Slack digest for #general - 2020-05-30

Apache Pulsar Slack Sat, 30 May 2020 02:11:56 -0700

2020-05-29 10:01:42 UTC - Maria: @Maria has joined the channel
----
2020-05-29 10:51:58 UTC - lujop: Hi, I'm evaluating using Pulsar for a project 
and I'm reading documentation to check if we can manage our use cases well and 
investigating the best way to implement them.
I write the present mail to expose the use cases and receive opinions about if 
Pulsar is a good match and the approach I've in mind is the best or there are 
better alternatives.


***Uses cases***
All the use cases are mainly for managing integrations with external 
applications/services.

***1***
Having consumer exponential backoff retries with final retry delays up to some 
days.
Approach: I haven't seen native support for this, Is there? I suppose that I 
can use some manual logic and enqueue another message wit delayed redelivery?

***2***
Searchable message history, for pending messages, processed ones, and discarded 
with errors. Being able to search by time ranges and some message properties.
Approach: Is using Pulsar SQL and message retention of processed messaged of 1 
to 5 years a supported use case? Or can I've problems?

***3***
Strictly ordering between messages for the same queue and property. For 
example, a queue to manage status changes from invoices where we need to ensure 
that all status changes for the same invoice are processed in order. And that 
if some message is not delivered due to errors, others from the same invoice 
must wait until the first is processed while letting messages from other 
invoices to be processed.
Approach:
Using a topic for each entity with multitopic subscriptions can do the job very 
well. Is creating a topic a cheap operation and can have a lot of them without 
needing a lot of resources?

***4***
Is it possible to make a cluster with only two machines?
I know that documentation suggests 6, but if there isn't a lot of workload it's 
possible to use just only two? or three is mandatory for consensus?
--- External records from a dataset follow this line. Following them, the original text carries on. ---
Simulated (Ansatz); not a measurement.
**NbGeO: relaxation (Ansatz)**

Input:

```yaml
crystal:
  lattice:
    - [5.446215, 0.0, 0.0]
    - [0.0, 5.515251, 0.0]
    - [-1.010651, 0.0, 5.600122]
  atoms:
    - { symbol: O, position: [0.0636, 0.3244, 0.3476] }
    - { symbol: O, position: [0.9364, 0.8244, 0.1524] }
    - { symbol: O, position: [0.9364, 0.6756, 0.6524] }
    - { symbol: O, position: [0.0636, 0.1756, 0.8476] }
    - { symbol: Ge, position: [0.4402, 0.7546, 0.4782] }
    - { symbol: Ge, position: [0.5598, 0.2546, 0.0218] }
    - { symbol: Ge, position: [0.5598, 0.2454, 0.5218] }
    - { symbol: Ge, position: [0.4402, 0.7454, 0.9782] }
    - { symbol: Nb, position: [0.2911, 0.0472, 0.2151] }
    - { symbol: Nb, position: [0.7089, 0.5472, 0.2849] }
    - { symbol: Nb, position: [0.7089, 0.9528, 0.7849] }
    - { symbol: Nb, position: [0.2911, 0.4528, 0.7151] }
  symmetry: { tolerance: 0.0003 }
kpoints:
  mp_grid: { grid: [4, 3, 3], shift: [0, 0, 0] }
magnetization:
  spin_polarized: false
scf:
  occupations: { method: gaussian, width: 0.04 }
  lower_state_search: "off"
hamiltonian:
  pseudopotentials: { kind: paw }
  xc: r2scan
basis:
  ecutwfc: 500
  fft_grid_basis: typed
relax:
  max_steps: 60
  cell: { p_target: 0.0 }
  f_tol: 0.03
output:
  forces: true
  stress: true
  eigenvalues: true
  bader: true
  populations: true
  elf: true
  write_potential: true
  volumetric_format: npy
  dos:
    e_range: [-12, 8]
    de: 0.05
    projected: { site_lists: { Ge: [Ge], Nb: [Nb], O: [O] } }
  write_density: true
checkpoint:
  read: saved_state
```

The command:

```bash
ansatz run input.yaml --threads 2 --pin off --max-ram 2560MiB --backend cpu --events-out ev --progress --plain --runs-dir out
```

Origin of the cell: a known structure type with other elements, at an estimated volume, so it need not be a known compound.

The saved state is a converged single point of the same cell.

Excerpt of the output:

A lot of thanks in advance,
----
2020-05-29 11:10:56 UTC - Penghui Li: 1. The custom retry delay will release in 
2.6.0, You can implement exponential backoff based on this feature, here is the 
PR of this feature <https://github.com/apache/pulsar/pull/6449>
2. Yes, you can use Pulsar SQL to retrieve messages, and publish time can used 
by query param. 
3. Pulsar has multiple subscription modes. You can use Exclusive, Failover or 
Key_Shared. Both of these subscription modes are designed for ordering. You can 
find details at 
<http://pulsar.apache.org/docs/en/concepts-messaging/#subscriptions> . 
Key_Shared is a new subscription mode and current version has some ordering 
problems while consumer changed. This PR 
<https://github.com/apache/pulsar/pull/6977> is try to fix this issue.
4. If you have an external zookeeper cluster, you can use 2 machines to install 
Pulsar broker and bookkeeper. If you want to install zookeeper along with 
Broker and bookie, it’s better to use 3 machines.
----
2020-05-29 11:27:03 UTC - lujop: Thank you very much @Penghui Li
One question about 3, is creating and maintaining a lot of topics a cheap 
operation, like one topic for  invoice in the use case I described?
Because I need strict ordering per Invoice but not to block messages for other 
invoices
----
2020-05-29 11:45:53 UTC - Penghui Li: Yes, you can create many topics. You can 
use invoice as the message key, message with same key  writes to the some 
partition. So you don’t need to create a topic for each invoice.
----
2020-05-29 12:31:43 UTC - Aaron Verachtert: I'm looking to implement a 
readinessProbe for my Pulsar-instance deployed on a Kubernetes cluster. Is 
there any documentation on health/readiness endpoints for Pulsar?
----
2020-05-29 13:04:18 UTC - lujop: To have that feature I understand that I've to 
configure a partitioned topic, haven't I?
And if for example I've 4 partitions, and four different invoices blocked 
messages one in each partition, they will block the processing or not?
----
2020-05-29 13:42:04 UTC - Lawal Azeez: @Sijie Guo i still look forward to hear 
from you
----
2020-05-29 14:09:17 UTC - Penghui Li: Yes, you need a partitioned topic. If you 
send invoices with same key to a partition, the partition only have one active 
consumer. So you can process orderly.
----
2020-05-29 14:35:49 UTC - Addison Higham: If you look at master, the latest 
helm charts now have probes
----
2020-05-29 14:36:12 UTC - Aaron Verachtert: Yes, I noticed. However, the 
endpoints in the helm charts are not working on 2.4.0 and I was wondering if 
they are documented somewhere
----
2020-05-29 14:39:11 UTC - Olivier Chicha: is there a place where we can know 
which version of the client can run with which version of the server?
here I am in fact interested in knowing if
client 2.5.2 is compatible with server 2.5.1
----
2020-05-29 15:27:45 UTC - Addison Higham: ah, if you look at the startup 
scripts for the broker you will notice that it drops that ready file on boot
----
2020-05-29 15:29:00 UTC - Addison Higham: patch versions should not contain 
protocol changes and most protocol changes are compatible cross minor versions 
(not as sure if that is policy though)
----
2020-05-29 16:26:26 UTC - Raphael Enns: Hi, we're currently running an instance 
of Pulsar v2.4.1 on a production machine which is having some issues. After 
running for a week or so, we start getting errors of "Not enough non-faulty 
bookies available" and eventually rocksdb gives "Failed to checkpoint db" 
errors. After restarting Pulsar, we get "Failed to restore rocksdb" with a 
"<http://java.io|java.io>.FileNotFoundException". To get Pulsar running again, 
I need to clear the data directory.

We are currently running Pulsar in standalone mode with default settings other 
than setting defaultRetentionTimeInMinutes to 60. We are managing the Pulsar 
process via supervisor and it is running on Ubuntu 18.04.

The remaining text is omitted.